He bombed Tokyo – 1st Lt. Bob Althoff flew 35 missions over Japan in a B-29 ‘Superfortress’

Bob Althoff of River Haven Mobile Home Park, south of Punta Gorda, FL holds on to "Duke V," his 109-pound pet Doberman. The octogenarian piloted a B-29 "Superfortress" on 35 missions over Japan during the closing months of World War II. Sun photo by Don Moore

Bob Althoff of River Haven Mobile Home Park, south of Punta Gorda, Fla. holds on to “Duke V,” his 109-pound pet Doberman. The octogenarian piloted a B-29 “Superfortress” bomber on 35 missions over Japan during the closing months of World War II. Sun photo by Don Moore

Old “Iron Pants” decreed that the B-29 bombers would fly firebomb raids over Tokyo at 7,000 feet after taking command of the 20th Air Force. The “Superfortress” crews had been flying raids at 25,000 feet, Bob Althoff, pilot of one of the bombers, recalled decades later.
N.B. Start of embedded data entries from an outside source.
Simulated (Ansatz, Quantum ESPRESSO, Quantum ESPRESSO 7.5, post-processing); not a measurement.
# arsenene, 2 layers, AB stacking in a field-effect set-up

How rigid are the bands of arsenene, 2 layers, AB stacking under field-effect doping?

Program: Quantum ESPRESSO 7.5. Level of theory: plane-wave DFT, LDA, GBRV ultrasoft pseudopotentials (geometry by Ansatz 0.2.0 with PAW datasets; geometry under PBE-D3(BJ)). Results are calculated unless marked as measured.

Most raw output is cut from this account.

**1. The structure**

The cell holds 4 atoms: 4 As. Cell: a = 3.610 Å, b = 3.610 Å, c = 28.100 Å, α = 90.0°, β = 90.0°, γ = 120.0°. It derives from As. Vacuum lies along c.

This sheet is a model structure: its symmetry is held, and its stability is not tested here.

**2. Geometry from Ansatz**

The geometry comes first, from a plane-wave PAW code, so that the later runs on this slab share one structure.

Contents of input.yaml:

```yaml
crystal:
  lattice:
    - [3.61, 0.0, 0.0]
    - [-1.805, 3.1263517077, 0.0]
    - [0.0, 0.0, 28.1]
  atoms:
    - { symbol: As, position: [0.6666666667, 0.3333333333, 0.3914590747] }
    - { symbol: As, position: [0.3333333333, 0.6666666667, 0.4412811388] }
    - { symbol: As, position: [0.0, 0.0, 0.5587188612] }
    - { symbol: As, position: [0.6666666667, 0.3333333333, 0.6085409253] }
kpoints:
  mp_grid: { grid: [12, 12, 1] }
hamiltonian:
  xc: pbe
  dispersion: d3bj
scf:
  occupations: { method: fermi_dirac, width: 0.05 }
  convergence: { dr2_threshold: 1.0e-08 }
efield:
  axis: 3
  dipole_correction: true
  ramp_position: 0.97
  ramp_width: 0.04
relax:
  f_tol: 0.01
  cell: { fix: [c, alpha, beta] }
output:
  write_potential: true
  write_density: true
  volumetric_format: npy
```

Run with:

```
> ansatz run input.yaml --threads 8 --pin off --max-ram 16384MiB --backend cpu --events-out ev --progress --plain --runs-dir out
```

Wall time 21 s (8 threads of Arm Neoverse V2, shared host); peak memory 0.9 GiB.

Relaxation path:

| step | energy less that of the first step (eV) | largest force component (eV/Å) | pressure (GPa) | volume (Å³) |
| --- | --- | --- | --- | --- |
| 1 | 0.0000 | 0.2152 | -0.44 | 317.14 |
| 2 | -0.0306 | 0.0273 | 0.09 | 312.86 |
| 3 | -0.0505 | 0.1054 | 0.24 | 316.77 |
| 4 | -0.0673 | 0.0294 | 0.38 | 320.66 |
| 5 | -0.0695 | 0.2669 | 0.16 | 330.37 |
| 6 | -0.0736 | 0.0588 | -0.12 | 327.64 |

“‘If you send those B-29s in at 7,000 feet to bomb Tokyo, you won’t have any B-29s and you won’t have any B-29 crews,’ a subordinate told Gen. Curtis LeMay, the new commander of the 20th Air Force. ‘Iron Pants,’ as he was called by his men, looked at him and replied, ‘Well, we’ll get more B-29s.’ He never said anything about getting more crews.

“We started flying firebomb raids over Japanese cities at 7,000 to 10,000 feet,” the 84-year-old resident of River Haven mobile home park, south of Punta Gorda, Fla. said. “We didn’t know it at the time, but it turned out to be a blessing in disguise because the Japanese had their anti-aircraft guns set for 25,000 feet.”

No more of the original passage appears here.